Not necessarily. If you’re using Image objects to store the results of drawing operations, this may incur performance penalties from having to flush GPU textures into main memory. If the image sizes are based on the size and resolution of the interface, then using a large high-resolution display could cause you to exhaust the available bandwidth to transfer all of this image data, resulting in slowdowns. i.e. the program might be using predominantly hardware-accelerated drawing but still be bottlenecked by the CPU or by memory bandwidth for some reason.
As I mentioned previously, the best way to track down performance issues is to use a profiler. Removing unnecessary function calls will help, but if the performance is still unnacceptable then you can use the profiler to determine where the program is spending its time. Then, you’ll know where to focus your efforts.
Are your Intel and Arm machines both running the same version of macOS? If not, what versions are they each running? Some newer versions have a known issue where the invalid/dirty region of the screen is misreported, causing the entire window to be invalidated on each frame, which may result in worse performance than macOS versions that correctly report the dirty screen region. This is only a guess, so again, I recommend profiling to work out what’s really going on.

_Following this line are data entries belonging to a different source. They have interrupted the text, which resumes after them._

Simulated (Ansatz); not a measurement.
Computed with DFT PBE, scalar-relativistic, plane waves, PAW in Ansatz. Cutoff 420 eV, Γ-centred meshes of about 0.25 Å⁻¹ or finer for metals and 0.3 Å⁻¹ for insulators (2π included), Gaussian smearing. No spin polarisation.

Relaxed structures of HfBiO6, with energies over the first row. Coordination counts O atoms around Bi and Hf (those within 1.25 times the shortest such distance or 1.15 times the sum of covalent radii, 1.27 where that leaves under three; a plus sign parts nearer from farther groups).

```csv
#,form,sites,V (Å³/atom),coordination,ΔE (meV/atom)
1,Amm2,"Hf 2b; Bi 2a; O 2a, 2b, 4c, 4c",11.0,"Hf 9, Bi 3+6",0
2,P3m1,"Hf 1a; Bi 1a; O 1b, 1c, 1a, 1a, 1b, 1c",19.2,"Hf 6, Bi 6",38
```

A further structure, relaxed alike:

A bit of an update on this issue, I have abandoned the drawing part for a while, and now I am looking at it again. I have dug deeper into this issue, now I can confirm that OpenGL is used when painting, but this did not speed up my drawing unfortunately. I am even using the renderOpenGL function instead of paint, but that’s not helping either.
The problem is that the Path class still uses CPU when rasterising paths, and the larger the screen area the slower rasterising becomes. I have no clue why this is only a problem on Apple silicon though, and why is it very fast and smooth on 7 years old Intel processors. My M4 Pro should be running circles around my Cascade Lake core i9. I am assuming that the Path class is using the CPU on Intel platforms too. My requirements aren’t even that crazy, I want to paint a frequency spectrum graph using Path, which has 300 points horizontally, that’s 300 lines that needs to be calculated and rasterised 30 times a second. I also want it to be a filled closed polygon, and I apply smoothing on it using the createPathWithRoundedCorners call. I can clearly see that if I make my render window smaller, the drawing speeds up and becomes smooth, and if I maximise the window it slows down very badly, as the area for rasterisation increases.
Have you tried building with the JUCE_ENABLE_REPAINT_DEBUGGING
macro enabled? This will quickly show whether your plug-in is redrawing portions of the screen that should not be redrawn (i.e. those portions are not changing).
Thanks for the idea, I didn’t know about this macro, and I will definitely try it. Currently it is not doing anything, probably because I am already using renderOpenGL() instead of paint(). Right now I am trying to do some instrumentation to spot the worst offenders. This still does not explain though why it was running smoothly on intel. The main logic of the application and the drawing routines did not change, and I have already gone through an optimisation and profiling session where I made sure that nothing unnecessary is being called. It was running at around 40% cpu on Intel, that includes audio processing and filtering, and drawing. Now with my M4 Pro I am at around 140%.
IIRC JUCE will tell the core-graphics about the path information and core-graphics will decide how to rasterize paths. You may look at a simple project that I am developing. It can draw about two FFT analyzer results (both about 250 points) at 60 H. See GitHub - ZL-Audio/ZLSplitter: splitter plugin
Thanks for your reply. I am not sure what you are talking about - your code does not mention OpenGL at all. You are just using juce::Path, with juce::Path::startNewSubPath and juce::Path::lineTo.
If you are only drawing a frequency spectrum or several filter responses, juce::Path would be more than enough (might be a bit problematic on Linux).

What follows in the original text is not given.